Skip to content
Two-Stream Neural Networks for Tampered Face Detection

Two-Stream Neural Networks for Tampered Face Detection

Authors: Peng Zhou, Xintong Han, Vlad I. Morariu, Larry S. Davis
Institution: University of Maryland, College Park
ArXiv: 1803.11276 — Link

TL;DR

The paper proposes a two-stream neural network for detecting face tampering (face swaps) in images. One stream uses GoogLeNet to classify tampered faces by visual artifacts, while the second stream uses steganalysis features with a triplet network to capture low-level noise inconsistencies. The approach achieves 0.927 AUC and introduces the SwapMe/FaceSwap dataset with 2010 high-quality tampered face images.

Contributions

  • Two-stream architecture combining high-level visual artifact detection with low-level noise residual detection for face tampering
  • Patch-based triplet network refinement of steganalysis features to better capture in-camera noise and CFA patterns
  • SwapMe and FaceSwap dataset: 2010 tampered images created using two different face-swapping algorithms, with diverse identities and realistic post-processing
  • Demonstration that complementary evidence streams improve robustness to post-processing techniques (resizing, blurring)

Method

The two-stream architecture captures different evidence of tampering:

Face Classification Stream: Uses GoogLeNet (Inception V3) fine-tuned to classify whether a face is tampered or authentic. The network learns high-level tampering artifacts such as stitching artifacts near boundaries, unnatural edges around lips, and blurring effects. Input faces are resized to 299×299.

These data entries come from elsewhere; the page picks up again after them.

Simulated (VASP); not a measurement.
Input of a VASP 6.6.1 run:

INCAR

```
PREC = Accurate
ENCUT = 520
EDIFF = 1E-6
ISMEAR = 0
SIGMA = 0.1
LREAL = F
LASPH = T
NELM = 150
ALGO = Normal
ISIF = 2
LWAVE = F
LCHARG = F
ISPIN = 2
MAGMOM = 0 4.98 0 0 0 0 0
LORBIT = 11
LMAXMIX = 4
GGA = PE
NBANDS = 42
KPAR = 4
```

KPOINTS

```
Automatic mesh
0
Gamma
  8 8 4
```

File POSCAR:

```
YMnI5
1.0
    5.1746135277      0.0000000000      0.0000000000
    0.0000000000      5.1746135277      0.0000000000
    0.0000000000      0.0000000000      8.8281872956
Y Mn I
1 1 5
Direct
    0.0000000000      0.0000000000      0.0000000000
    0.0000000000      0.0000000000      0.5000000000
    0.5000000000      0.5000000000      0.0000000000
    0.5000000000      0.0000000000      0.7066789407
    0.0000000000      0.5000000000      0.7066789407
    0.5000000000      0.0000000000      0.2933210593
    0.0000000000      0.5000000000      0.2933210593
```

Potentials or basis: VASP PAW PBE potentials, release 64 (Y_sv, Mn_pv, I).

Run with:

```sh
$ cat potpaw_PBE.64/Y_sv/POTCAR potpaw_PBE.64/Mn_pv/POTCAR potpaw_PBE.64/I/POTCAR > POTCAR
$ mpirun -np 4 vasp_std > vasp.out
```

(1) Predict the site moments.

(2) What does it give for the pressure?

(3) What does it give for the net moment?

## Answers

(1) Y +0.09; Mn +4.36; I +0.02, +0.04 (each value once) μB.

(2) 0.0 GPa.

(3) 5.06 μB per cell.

Patch Triplet Stream: Extracts steganalysis features (CFA-aware features capturing local noise residuals) from image patches and refines them using a triplet loss network. The triplet loss ensures patches from the same image cluster close together in embedding space while patches from different images are far apart. This forces the network to learn camera and noise characteristics. For a test image, patches are extracted using a sliding window (128×128 patch, 64-pixel stride). An SVM is trained on-the-fly for each test image to classify patches as tampered (from a different image) or authentic (from the same image).

Fusion: Final tampering score combines GoogLeNet classification output F(q) with averaged SVM patch scores weighted by balance factor λ.

Results

Evaluated on SwapMe test set using cross-training protocol (train on FaceSwap, test on SwapMe to avoid learning algorithm-specific artifacts):

  • Two-stream network: AUC 0.927
  • Face classification stream alone: AUC 0.854
  • Patch triplet stream alone: AUC 0.875
  • Steganalysis features + SVM baseline: AUC 0.794
  • CFA pattern method: AUC 0.618
  • IDC (DCT-based): AUC 0.543

The two-stream approach significantly outperforms prior methods, demonstrating the value of combining complementary detection signals. The method successfully detects tampering even when post-processing (resizing, boundary blurring, blending) is applied.

Connections

Notes

Strengths: The two-stream approach is well-motivated—combining visual artifacts (high-level) with noise residuals (low-level) provides robustness. The cross-algorithm training/testing protocol is sound for avoiding overfitting to specific face-swapping techniques. Visualization of Class Activation Maps clearly shows the network learns meaningful tampering artifacts. The SwapMe/FaceSwap dataset addresses limitations of prior datasets by focusing specifically on face regions with realistic post-processing.

Limitations: Method struggles with small faces (< 50×50 pixels) due to upsampling loss in the classification stream and patch size constraints in the triplet stream. The triplet network requires steganalysis feature extraction, which adds computational cost; end-to-end learning could be more efficient. Evaluation is limited to the authors' SwapMe/FaceSwap dataset; generalization to other tampering techniques or in-the-wild scenarios is unclear. The SVM is trained per-image at test time, which is computationally expensive at deployment.

Relevance to fake news: Face tampering and deepfakes are important vectors for creating misleading content. While this paper focuses on technical detection rather than misinformation dynamics, it contributes methods for forensic analysis of manipulated media that could be misused in disinformation campaigns.